I've never wanted to be a waitress. I knew without even trying that it is a difficult job and the second most underpaid position available. (Teaching being the first) Ever since I started getting jobs, I promised myself I would never even apply to be a waitress. I've worked at a swimming pool, doling out tubes for the lazy river 'n such. I've cleaned the house of a completely anal woman who didn't really even need me to clean it because it was never dirty in the first place. I've done homework while sitting at the front desk of dorms and answering questions every hour or so. Lastly, I've worked in a clothing store where I helped women pick out the specific shade of white that would go perfect with their black slacks. I thought I was doing a pretty good job of not ever being a waitress.

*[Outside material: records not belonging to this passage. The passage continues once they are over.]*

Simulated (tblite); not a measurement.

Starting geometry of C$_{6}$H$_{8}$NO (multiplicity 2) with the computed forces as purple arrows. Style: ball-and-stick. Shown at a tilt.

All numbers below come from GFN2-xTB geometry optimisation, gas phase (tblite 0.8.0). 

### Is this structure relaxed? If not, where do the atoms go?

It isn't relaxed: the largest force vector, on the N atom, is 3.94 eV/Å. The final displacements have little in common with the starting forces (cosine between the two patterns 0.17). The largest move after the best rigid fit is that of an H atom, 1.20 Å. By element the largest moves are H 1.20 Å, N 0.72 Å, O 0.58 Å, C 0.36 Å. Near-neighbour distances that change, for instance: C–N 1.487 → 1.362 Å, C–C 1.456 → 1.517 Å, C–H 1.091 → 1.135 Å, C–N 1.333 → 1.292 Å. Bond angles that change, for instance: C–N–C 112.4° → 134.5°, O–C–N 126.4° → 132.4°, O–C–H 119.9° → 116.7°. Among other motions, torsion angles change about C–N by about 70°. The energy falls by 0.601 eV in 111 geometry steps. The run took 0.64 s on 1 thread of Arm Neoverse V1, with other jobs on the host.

Then I moved to Manhattan. And even though I had been offered a couple positions, the only one that was truly promising was a waitressing job in a hotel. The people were incredibly nice and I knew that I would fit in with their personalities. I also thought, "Well, hotel food is usually more expensive than most restaurants. So that will probably mean a high quality of people and bigger tips." And after borrowing over $500 from a number of relatives, I decided that I really needed a job, no matter what it was.
I only made it through half a days worth of training. The girl who trained me had been a waitress for over five years and it showed. She had the rhythm down. I think it had become like a math problem for her. She just followed the formula without even thinking and even though the numbers were different for each problem, the outcome would always be correct. She was also incredibly smart and kind about what to teach me. If you've ever "shadowed" someone at a job, you know how awkward it is. You are essentially two steps behind them while they try to do everything like they normally would. Except that they have to keep doing three point turns because you are always inadvertently in their way. I imagine its a lot like having a four year old child who won't leave you the heck alone, but they don't know any better so you can't get mad at them when they spill coke on a table or forget where to put the dirty napkins.
After an hour of this, my breathing got heavy and I couldn't calm it down. I didn't have time to! I couldn't ask for a five minute break only an hour into training. There was so much information coming at me in all directions. I didn't have a chance to process what I had just learned before a new situation came up. The only tasks I could hold on to were the ones we performed about 10 times. And even then I'd be worried I was doing it wrong. "How much ice do I put in the cup?" "Like this?" "I don't even remember what table wanted this."
When I saw the guy who hired me, I pulled him aside and explained that I was in way over my head. He spent an hour helping me fill out paperwork and then showing me around the hotel, only for me to quit three hours into my training. I felt like a complete jerk. He took me out back to get some air and give me a pep talk. I fought back tears and eventually got light headed, then dizzy, then couldn't focus at all because I hadn't been breathing naturally since the conversation started.
"I just want you to challenge yourself."
But I already feel like I challenge myself everyday in so many ways... quitting during my first day on the job is just about biggest challenge I've ever had.
Now you're all probably wondering what job I am going to get. I'm already indebted to many friends and family members. I've been willingly accepting free food/drinks from anyone who offers (which I absolutely never do, so you can tell how desperate I am). I'm only planning to live in Manhattan for at least two months. I will not get a job. Do not mistake that sentence as me having a negative attitude. I am consciously deciding to not look for a job this summer and to graciously accept any help that my support system is willing to give me. When I made this decision, I broke out in a stress rash all over my arms, ears, face, and neck but this way, unlike last summer, I won't feel guilty the whole time (just itchy). I'm saying right now: "I do not have a job. I will not look for a job. This does not make me lazy or dumb. It makes me a freeloader. It also makes me a free spirit for two months."
I plan to use this time to focus on my mental health and to have a good time. Be jealous.